The Many Faces of Big
Our friend Jim Ericson at Information Management has some thoughts on a recent DM Radio segment with James Kobelius of Forrester research and Neil McGovern from Sybase. The topic of the program was real-time data warehousing. Jim notes that one of the key buzzwords to emerge in the discussion was Big Data, and that some pretty interesting stuff starts to happen when big data meets CEP (complex event processing):
McGovern was talking about complex event processing or CEP (another pregnant term) and the idea of bringing the data to the query, rather than the other way around, which is something we’re seeing more of now with in-memory analytic processing and the advent of the petabyte-scale data warehouse.
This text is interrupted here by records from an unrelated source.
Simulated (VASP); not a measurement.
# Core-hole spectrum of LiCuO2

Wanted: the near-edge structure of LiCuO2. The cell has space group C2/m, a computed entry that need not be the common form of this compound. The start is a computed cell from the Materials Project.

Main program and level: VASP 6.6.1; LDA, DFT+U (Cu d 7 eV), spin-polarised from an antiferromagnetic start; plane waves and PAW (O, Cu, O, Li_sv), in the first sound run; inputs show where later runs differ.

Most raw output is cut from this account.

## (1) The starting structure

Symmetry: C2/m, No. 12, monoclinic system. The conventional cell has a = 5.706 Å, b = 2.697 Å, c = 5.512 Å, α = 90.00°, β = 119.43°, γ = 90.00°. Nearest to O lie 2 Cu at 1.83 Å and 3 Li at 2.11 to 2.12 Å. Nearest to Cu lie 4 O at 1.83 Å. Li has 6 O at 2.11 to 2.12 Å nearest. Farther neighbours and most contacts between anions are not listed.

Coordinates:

That’s what CEP tends to be about, a kind of forensic analysis (like a series of corpses to pick over moving by on a conveyor belt) of something that’s actually just an invisible blur. McGovern says “one of the faster feeds” he knows about in financial services uses an engine that monitors one million transactions per second.
Ahem. I stopped to confirm he’d said “one million transactions per second.”
Not that long ago, the only attribute of data bigness that got much attention was the size of the data itself. And it’s still a huge consideration — if you’ll pardon the expression. Managing exponential data growth is important; we do live in an age of petabyte-sized data warehouses (and of taking the data to the query.) But increasingly we are realizing that it isn’t just about size, that there are a number of different factors that contribute to the bigness of Big Data.
To name just a few…
- The number of users accessing the data
- The volume of queries / analyses that data is subject to
- The complexity of the queries / analyses performed
- The speed with which results must be returned
Even a modest amount of data becomes Big Data as such requirements become more and more demanding. In the end, a Big Data solution has to be one that accommodates more than one factor at a time. As organizations experience growing pains with data “bigness” emerging along multiple, often unexpected dimensions, the need for an analytics environment that scales flexibly, and in line with what the business demands, becomes increasinglyclear.